No Quick Fix: Addressing Frictions in Cross-Border Payments
CEO Marc Bayle de Jessé explores the regulatory, legal and operational changes that must be considered when addressing the current frictions in existing payment infrastructures and arrangements.
The Financial Stability Board’s (FSB) Cross-Border Payments Roadmap rightly focuses on improvements to existing payment infrastructures and arrangements. Such improvements are needed to address current frictions that limit access, increase costs, and leave risks unmitigated. Removing these frictions involves careful consideration of the regulatory, legal, and operational changes required – many of which cannot be readily addressed by simply adopting a new technology or shifting to a new type of infrastructure.

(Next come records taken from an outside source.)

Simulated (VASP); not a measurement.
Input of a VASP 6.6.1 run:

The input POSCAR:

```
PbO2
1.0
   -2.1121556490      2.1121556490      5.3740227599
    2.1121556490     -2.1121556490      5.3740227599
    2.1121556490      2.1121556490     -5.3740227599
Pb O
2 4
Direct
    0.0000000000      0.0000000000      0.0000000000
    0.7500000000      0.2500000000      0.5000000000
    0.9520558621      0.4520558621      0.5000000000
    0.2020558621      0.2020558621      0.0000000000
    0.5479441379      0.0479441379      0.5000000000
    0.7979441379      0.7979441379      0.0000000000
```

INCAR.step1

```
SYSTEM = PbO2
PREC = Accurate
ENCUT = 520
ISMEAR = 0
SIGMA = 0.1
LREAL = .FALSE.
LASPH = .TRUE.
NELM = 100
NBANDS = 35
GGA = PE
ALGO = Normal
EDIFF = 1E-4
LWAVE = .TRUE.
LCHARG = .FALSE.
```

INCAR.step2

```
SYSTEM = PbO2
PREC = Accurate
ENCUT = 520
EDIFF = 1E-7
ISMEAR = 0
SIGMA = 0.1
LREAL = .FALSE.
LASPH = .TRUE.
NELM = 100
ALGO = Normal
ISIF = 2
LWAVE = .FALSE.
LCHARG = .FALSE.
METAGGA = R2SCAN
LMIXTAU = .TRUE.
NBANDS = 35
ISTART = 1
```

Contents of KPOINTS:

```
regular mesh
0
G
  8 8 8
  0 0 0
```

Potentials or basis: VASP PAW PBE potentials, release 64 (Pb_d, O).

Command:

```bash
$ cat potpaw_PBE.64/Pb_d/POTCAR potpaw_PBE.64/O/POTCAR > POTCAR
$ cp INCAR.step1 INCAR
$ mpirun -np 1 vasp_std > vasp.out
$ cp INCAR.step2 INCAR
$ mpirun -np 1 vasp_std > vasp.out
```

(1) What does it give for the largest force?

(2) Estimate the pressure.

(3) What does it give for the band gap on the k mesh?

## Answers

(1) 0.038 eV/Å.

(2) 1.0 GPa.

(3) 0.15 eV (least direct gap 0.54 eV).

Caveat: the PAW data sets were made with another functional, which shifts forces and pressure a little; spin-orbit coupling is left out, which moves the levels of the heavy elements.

Core to CLS’s purpose is to mitigate foreign exchange (FX) settlement risk, the risk that one party to an FX transaction will pay the currency it sold but not receive the currency it bought. CLS continually seeks to add currencies to its settlement system (CLSSettlement), and is in the process of onboarding the Chilean peso as its 19th currency. Despite recent reports suggesting FX settlement risk is on the rise, CLS’s ability to expand its payment-versus-payment (PvP) protection to new currencies and improve direct access to CLSSettlement will remain limited unless there are changes to the regulatory regimes applied to systemically important infrastructures like CLS.
Few remaining currencies can meet CLS’s currency onboarding standards, which derive from the Committee on Payments and Market Infrastructures’ and the International Organization of Securities Commissions’ Principles for Financial Market Infrastructures, other applicable regulations, and CLS’s own standards for CLSSettlement. Principle 1, legal basis, and Principle 8, settlement finality, have presented the largest obstacles to onboarding new currencies to CLSSettlement. As a result, CLS has started to formalize its views around a new, separate solution for non-CLS currencies (in support of Building Block 9 of the FSB Roadmap – facilitating increased adoption of PvP). Key questions on operating model, account type, settlement finality, and applicable standards remain, and a flexible and agile way of thinking will be required to answer those questions. New technology on its own will not be able to address them.
“Removing these frictions involves careful consideration of the regulatory, legal, and operational changes required”
Specific to access, as a general rule CLS believes it is important to assess the trade-off between participant accessibility and the potential changes to the risk profile of the ecosystem. However, CLS believes there is merit in ensuring that, from a legal perspective, the following categories of low risk non-bank participants will have the ability to directly participate in systemically important FMIs: 1) supranational institutions and multilateral development banks; 2) foreign systemically important FMIs and their operators; and 3) sovereign wealth funds. Depending on the jurisdiction, changes to existing regulations and legislation, including the EU’s Settlement Finality Directive, may be required to accomplish this goal.
While the use of new technology may help address current frictions, technology is only one part of the complicated equation to achieve a faster, cheaper, more transparent, and more inclusive global payment system.